This module provides support for import of data in other formats (supported by extension modules) into nodes to be added to a store.
With various node properties, Lethe can be used to organize your browser bookmarks or the bibliography of your article. With this module and node importer extensions, you can add new entries to such a site directly from the browser files or BibTeX databases.
Why name it ‘node importers’? Support for importing whole wikis with their histories should be implemented in future, while this interface won’t be appropriate for it. Complete nodes are imported, with no previous history.
To implement your own importer extension, add a module to the lethe.ext.node_import package (and update __all__ there) with a subclass of Importer or one of its abstract subclasses defined in this module. To use the importers, use get_importer, types or, for complex tasks, ImporterRegistry.
Base class for node importers.
An instance handles imports into a single store, while it doesn’t save the nodes.
Use get_importer instead of instantiating these objects.
A string or a compiled regular expression describing the names of files that this importer supports. The string is the file name without directory names, the regular expression is matched on the whole path given.

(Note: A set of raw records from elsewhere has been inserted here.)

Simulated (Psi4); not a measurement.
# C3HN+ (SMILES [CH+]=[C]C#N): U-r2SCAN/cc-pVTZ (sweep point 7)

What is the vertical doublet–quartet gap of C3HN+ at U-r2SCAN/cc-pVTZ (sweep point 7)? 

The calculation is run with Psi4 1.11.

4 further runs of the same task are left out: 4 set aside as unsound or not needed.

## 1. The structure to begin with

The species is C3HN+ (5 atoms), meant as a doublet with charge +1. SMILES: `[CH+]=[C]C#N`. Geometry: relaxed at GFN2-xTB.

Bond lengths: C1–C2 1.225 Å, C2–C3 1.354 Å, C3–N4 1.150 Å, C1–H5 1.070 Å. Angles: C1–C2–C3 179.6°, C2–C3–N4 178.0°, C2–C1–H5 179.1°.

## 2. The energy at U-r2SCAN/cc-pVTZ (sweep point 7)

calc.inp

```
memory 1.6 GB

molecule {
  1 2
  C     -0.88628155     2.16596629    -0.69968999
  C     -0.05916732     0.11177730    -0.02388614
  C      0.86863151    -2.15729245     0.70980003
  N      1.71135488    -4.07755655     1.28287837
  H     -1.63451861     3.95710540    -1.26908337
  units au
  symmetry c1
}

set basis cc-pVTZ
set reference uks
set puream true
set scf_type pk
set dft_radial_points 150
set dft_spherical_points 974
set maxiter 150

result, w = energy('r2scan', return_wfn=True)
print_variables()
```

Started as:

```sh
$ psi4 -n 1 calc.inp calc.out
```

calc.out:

Iterate new uncommitted nodes for entries of the import file at path.
lethe.datastore.Store instance to which the imported nodes belong.
A human-readable name for this import format.
An importer that can import nodes from a string.
Subclasses must implement nodes_from_string.
Iterate new uncommitted nodes for entries in the string.
An importer that imports nodes from an XML document.
Subclasses must implement nodes_from_xml.
Iterate new uncommitted nodes for entries in an XML document.
|Parameters:||tree – an lxml.etree.ElementTree instance representing the document with entries to import|
An importer supporting SQLite database files as input.
Subclasses must implement nodes_from_db.
Manage node importer extensions.
Add all importers from lethe.ext.node_import.
Register an importer.
Return an Importer instance for use with the file at path.
The nodes are not imported by this function, for this you need to call Importer.nodes_from_path or a method of its subclass on the returned object.
ImporterRegistry.get_importer for the default registry providing all lethe.ext.node_import extensions.
ImporterRegistry.types for the default registry providing all lethe.ext.node_import extensions.
The lethe.ext.node_import package contains modules implementing specific importers. Don’t import them directly: lethe.node_import.get_importer should find an appropriate importer for the requested file.
Node importer for Mozilla places.sqlite.
See <https://developer.mozilla.org/en-US/docs/The_Places_database> for documentation of the database format used. Only bookmarks are imported, history and annotations are not used. Favicons are not imported.
Each bookmark is imported into a single node. Metadata is represented using props and descriptions are stored as node text.
the functionality of this module is very limited to what the author needed, with some understanding of the format used it could be made more generic and useful for other ways of using bookmarks
Node importer for places.sqlite.
Node importer for a custom recfile record type.
The input syntax is the same as supported by GNU recutils.
Bookmarks are read from a record set compatible with the following type:
%rec: Bookmark %key: URL %mandatory: Title Folder %unique: Title %unique: Folder %type: Visited date %type: Tag line %type: Language line %sort: Title
Records like this one can be imported:
URL: https://www.gnu.org/philosophy/bsd.html Title: BSD License Problem - GNU Project - Free Software Foundation (FSF) Folder: Root Tag: bsd Tag: free software Tag: licensing Visited: 2012-08-30 14:10:00.669158
For simplicity, the parser skips record descriptors and uses all records that have the URL field. The Description field is used for node text. All unknown fields are imported as properties with lowercased keys. Visited dates are supported only with the above format, they are assumed to be UTC.
This code should use GNU recutils Python bindings instead of the custom parser that it has now.
Importer for recfiles.